5 Comments
User's avatar
Vasco Gameiro's avatar

Hey,t hank you for the great post! One question I had while reading this:

In the two-step process where you first extract an embedding from the decision tree’s geometry and then fit a logistic regression on top of it, aren’t we increasing the risk of overfitting by effectively using information about the target in the feature construction?

From how I see it, the embedding is derived after training the tree on labels, so the features passed to the logistic regression already contain target-informed structure. Doesn’t this leak label information into the features and make overfitting more likely?

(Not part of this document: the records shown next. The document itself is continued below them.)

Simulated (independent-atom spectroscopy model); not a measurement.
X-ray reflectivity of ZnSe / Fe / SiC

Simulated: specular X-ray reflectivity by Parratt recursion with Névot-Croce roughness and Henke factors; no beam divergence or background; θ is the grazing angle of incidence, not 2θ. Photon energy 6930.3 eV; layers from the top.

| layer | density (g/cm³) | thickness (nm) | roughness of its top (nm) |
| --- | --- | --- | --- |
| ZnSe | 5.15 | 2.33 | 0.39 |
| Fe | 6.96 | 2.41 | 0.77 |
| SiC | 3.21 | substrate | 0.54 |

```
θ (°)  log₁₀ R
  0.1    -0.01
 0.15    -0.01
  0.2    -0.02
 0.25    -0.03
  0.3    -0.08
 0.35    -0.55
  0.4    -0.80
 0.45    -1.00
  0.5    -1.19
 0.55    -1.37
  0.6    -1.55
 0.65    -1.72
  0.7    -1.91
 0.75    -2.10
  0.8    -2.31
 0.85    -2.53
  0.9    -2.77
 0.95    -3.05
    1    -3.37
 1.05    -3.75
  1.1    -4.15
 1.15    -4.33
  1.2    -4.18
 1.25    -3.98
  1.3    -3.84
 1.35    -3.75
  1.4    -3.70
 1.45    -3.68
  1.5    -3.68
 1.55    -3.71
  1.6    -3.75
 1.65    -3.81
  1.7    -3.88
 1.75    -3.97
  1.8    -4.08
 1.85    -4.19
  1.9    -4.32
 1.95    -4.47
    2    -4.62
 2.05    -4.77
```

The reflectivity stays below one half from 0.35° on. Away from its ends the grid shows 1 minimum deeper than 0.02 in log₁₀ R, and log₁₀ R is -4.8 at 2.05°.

Or do you think that the randomization/ensemble nature of the forests plus regularization on the logistic regression (e.g., ℓ₂) largely mitigates that risk?

Agus Sudjianto's avatar

Always use training/testing splits so that no data leakage. The purpose here is converting global linear representation and make the model interpretable. Thus, you can do regularized regression (Ridge or Logistics). You can always do logistic regression on one-hot-encoded terminal leaves. If you do the right L2 regularization, the result should be very close to xgboost. But the model will not be interpretable because of thousands OHE. Thus, I created compact global linear representation space: you get better prediction + inherently interpretable model.

raghuram kowdeed's avatar

I have a question. So steps are create stretch matrix and apply transform by stretch matrix multiplication with feature . Then fit model per leaf right ? ( expanding with zeros on rest of leaves same as fitting model per leaf i.e interacting beta with discrete variable ) . My question since it is fitting leaf with linear transformation ( stretch matrix ), would it be same as just fitting model per leaf on feature without any transform ?

Agus Sudjianto's avatar

The leaf is for routing only. The model is the stretch matrix.

Agus Sudjianto's avatar

Not the same. This is converting the tree split coordinates. The goal here is to get global linear representation where you can fit linear models on much reduced terms of linear representation so that you get better and interpretable models.